Ferrule Crimps question

We use the square crimp and have found that it is actually the best for contact (at least for us). One of the problems with having the bare wire (even when it is tinned) is the fact that the wire can break very easily and can come out of the PDP and other places like the PCM or VRM extremely easily. In my opinion, ferrules are a great thing to invest in.

This is the one we use for crimping: https://www.alliedelec.com/american-electrical-inc-sq-28-10/70037566/?mkwid=soJZfsyPI&pcrid=30980760979&gclid=Cj0KCQiAvrfSBRC2ARIsAFumcm9ptqb2FgrAbIY3ZZ4bkI8qVp9dYodMjAKeMrJQYlKWRRD3V-n83uMaAqBcEALw_wcB

You never want to tin wires for use on clamp terminals. Tinning essentially turns the wire into a solid wire and depending on how good the person who is doing the tinning, the tinning action can then push solder up under the insulation. This causes wire fractures inside the insulation that will never be seen by anyone looking for an issue. Solid wire is not recommended for moving parts and devices like a robot.

If you do a good service loop, that’s a lot less likely to happen because the connector isn’t supporting the weight of the cable, just of the couple of inches of service loop. If you banjo-string it, you’re going to have problems.

Service loop: give yourself enough slack that you could disconnect and reconnect the wire without cutting any zip ties/removing fasteners. Zip tie, lace, or otherwise secure the insulated wire firmly (but not so firmly you risk damage to the insulation or wire inside) to the panel or chassis on a part that doesn’t move relative to the connector, just beyond the slack loop. In some implementations, this will cause a piece of wire that looks like a U or S going into the connector, other ways of doing it leave a full circular loop. You also want to keep in mind the bend radius of the wire when you’re doing this to make sure you don’t bend it so tightly the wire breaks inside the insulation.

Banjo string: wire that is under tension at the connector and/or end to end (i.e. so tight you could play it like a banjo)

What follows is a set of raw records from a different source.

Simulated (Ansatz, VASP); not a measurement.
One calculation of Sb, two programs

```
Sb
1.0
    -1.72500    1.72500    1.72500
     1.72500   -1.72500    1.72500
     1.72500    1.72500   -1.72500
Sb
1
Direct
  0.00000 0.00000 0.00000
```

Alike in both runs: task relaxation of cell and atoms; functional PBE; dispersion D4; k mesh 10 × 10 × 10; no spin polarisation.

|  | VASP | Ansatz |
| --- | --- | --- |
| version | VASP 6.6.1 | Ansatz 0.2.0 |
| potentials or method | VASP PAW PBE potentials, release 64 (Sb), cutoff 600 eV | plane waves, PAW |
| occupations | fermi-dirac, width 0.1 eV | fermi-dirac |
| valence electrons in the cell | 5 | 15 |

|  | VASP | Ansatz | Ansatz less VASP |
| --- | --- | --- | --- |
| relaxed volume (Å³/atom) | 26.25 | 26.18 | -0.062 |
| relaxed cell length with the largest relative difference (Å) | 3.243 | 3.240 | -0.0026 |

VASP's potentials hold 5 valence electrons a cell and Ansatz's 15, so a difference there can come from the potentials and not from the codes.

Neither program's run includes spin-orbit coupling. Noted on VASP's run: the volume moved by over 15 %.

There are several styles of crimp tools. Ratcheting tool troubles are normally operator error. Of the two styles, one uses a two-piece solid patterned jaw to crimp and leave a textured impression, the second uses several parallel plates that slide together. When using the first, an oversized ferrule will still make an acceptable connection. When using the second, the tool will damage an oversized ferrule. (Thus the operator error most common with ferrules.) Be sure to use the right ferrule for the wire. This applies not only to diameter but also length.

We prefer to ferrule everything we can. The ridges on the ferrule, left by the tool, increase the retention strength on the Wago and Weidmeuller connectors.